Mapping Scientific Frontiers: The Quest for Knowledge Visualization

Tony Cawkell (CITECH Ltd, Iver, UK)

Journal of Documentation

ISSN: 0022-0418

Article publication date: 1 June 2003

362

Keywords

Citation

Cawkell, T. (2003), "Mapping Scientific Frontiers: The Quest for Knowledge Visualization", Journal of Documentation, Vol. 59 No. 3, pp. 364-369. https://doi.org/10.1108/00220410310472554

Publisher

:

Emerald Group Publishing Limited

Copyright © 2003, MCB UP Limited


The fascinating subject – visualisation (note that an “s” rather than the US “z” in its title, is used in this review) has been defined as “making visible, especially to one's mind, things not visible to the eye”. Chen says “the goal of information visualisation is to reveal invisible patterns from abstract data. It brings new insights, not merely pretty pictures”.

Previous work by Edward Tufte

It was the three books by Tufte (1983, 1990, 1997) which aroused this reviewer's interest. Incidentally, since a review of visualisation was published in 2001 (Cawkell, 2001), another comprehensive book has appeared making available information in print previously only available from a Web site (Dodge and Kitchen, 2001).

Tufte dwells on intrinsic and aesthetic aspects of the topic – as well as on its merits for representing information interpreted in a concise fashion Others, such as Chen, are primarily interested in the second aspect – particularly in the representation and display of data made possible with computer software.

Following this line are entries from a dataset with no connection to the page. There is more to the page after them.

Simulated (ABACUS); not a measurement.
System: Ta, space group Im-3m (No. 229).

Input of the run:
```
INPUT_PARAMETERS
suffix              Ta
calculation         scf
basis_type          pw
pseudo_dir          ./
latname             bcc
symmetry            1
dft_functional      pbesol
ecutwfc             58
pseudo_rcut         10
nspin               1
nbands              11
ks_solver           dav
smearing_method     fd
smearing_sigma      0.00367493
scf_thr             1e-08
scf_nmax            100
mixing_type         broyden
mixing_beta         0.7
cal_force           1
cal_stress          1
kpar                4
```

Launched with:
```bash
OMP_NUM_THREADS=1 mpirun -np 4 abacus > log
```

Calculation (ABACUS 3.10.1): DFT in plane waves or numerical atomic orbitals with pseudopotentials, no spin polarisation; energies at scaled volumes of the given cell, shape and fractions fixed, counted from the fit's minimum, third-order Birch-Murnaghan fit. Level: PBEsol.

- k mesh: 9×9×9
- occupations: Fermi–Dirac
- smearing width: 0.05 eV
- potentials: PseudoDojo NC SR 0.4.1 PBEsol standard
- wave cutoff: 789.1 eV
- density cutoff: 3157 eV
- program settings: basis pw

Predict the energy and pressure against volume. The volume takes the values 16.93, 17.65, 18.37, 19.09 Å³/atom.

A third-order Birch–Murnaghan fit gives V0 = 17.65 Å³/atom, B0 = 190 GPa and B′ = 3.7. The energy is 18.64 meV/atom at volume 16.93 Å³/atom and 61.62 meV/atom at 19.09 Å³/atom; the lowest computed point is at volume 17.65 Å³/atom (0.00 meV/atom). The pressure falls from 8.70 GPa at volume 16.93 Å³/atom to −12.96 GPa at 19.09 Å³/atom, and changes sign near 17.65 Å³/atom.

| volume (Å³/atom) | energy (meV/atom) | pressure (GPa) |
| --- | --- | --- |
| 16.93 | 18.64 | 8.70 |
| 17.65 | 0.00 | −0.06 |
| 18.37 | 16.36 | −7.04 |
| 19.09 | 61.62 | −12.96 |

Some remarks about Tufte's books from my earlier article are summarised here. Tufte understands the nuances of a visual display. A design strategy is required which “sharpens the information resolution, the resolving power, of paper and video screen … Visual displays are simultaneously a wideband and a perceiver‐controllable channel”, he writes. These words summarise the requirements perfectly. Continuing: “at every screen are two powerful information‐processing capabilities, human and computer. Yet all communication between the two must pass through the low‐resolution narrow‐band video display terminal which chokes off fast, precise, and complex communication”.

Compare, for instance, the ease with which information provided in a newspaper like The Times may be scanned, read or ignored, with the poor performance of a screen and its associated electronics and software attempting to provide these functions – an unfortunate fact in view of the general use of screens for information display.

Tufte describes Minard's “Carte Figurative” showing the route taken by Napoleon's army to Moscow and back. The width of a track on a map denotes the reduction of the army from over 400,000 men who left France, to the 10,000 who returned to Paris. Tufte thinks that this diagram “may well be the best statistical graphic ever drawn”.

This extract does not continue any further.